Last week the Federal Circuit heard oral arguments during its September sitting in Washington DC. Here is a short recap of Keith Manufacturing Co. v. Butterfield, one of the argued cases we’re following. The case stands out for two reasons: the appellant did not file any reply brief, and the appellee did not make any oral argument.
As previewed on this blog, this case presents the issue of whether a “stipulated dismissal with prejudice functions as a ‘judgment’ under Fed. R. Civ. P. 54(a), allowing the defendant to move for an award of attorney’s fees.” This is an important question because whether attorneys’ fees may be sought after a stipulated dismissal with prejudice will no doubt impact parties’ decisions to enter into stipulated judgments to resolve disputes. Judges Taranto, Clevenger, and Hughes heard the oral argument.

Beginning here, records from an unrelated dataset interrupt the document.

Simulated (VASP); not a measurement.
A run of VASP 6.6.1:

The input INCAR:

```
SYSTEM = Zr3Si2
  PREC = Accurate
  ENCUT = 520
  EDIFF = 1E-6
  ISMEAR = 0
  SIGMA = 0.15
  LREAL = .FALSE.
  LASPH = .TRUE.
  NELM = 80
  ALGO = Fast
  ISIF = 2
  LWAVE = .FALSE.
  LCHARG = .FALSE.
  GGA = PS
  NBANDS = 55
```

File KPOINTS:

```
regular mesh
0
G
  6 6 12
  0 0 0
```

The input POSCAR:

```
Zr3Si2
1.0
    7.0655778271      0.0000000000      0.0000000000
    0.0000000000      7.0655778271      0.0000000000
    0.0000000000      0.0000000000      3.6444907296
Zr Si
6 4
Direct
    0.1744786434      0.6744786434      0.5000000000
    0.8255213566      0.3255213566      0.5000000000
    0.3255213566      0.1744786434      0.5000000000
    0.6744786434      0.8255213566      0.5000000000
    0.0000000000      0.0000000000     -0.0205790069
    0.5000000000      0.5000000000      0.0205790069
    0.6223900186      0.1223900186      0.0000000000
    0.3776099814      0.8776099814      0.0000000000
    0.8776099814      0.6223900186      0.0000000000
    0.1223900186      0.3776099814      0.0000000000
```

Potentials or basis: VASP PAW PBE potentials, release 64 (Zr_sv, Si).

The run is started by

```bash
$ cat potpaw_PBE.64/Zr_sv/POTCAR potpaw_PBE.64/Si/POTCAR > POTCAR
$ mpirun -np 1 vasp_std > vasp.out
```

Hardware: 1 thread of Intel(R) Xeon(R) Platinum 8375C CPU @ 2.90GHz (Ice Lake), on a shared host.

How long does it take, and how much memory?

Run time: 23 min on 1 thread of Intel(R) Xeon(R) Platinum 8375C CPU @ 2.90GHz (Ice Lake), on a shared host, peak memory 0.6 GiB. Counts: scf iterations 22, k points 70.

Shawn Kolitch argued on behalf of the appellant, Butterfield. He emphasized that treating a stipulated dismissal as a final judgment is not inconsistent with the Supreme Court’s holding in Microsoft v. Baker, nor is it inconsistent with the “law on prevailing party determination.” Kolitch then focused the judges on two questions: “what is a judgment” and “whether a stipulated dismissal is a judgment.” In response to a question about Tenth Circuit precedent, Kolitch agreed that in the Tenth Circuit a judgment “includes a decree,” which covers all appealable orders. Kolitch explained that a stipulated dismissal should be included as a judgment because it “decides something” and has preclusive effects on the plaintiff.
Bruce Kaser, representing appellee Keith Manufacturing, did not make any oral argument, but rather chose to stand on the briefs. The judges appeared surprised, going so far as to ask Kaser if he would rely upon his briefs and not make any oral argument “even if you are going to lose on what you said in your briefs.” Kaser stood his ground, responding “[w]e will stand on what we have to say in our briefs.” As a result, the judges did not ask Kaser any questions.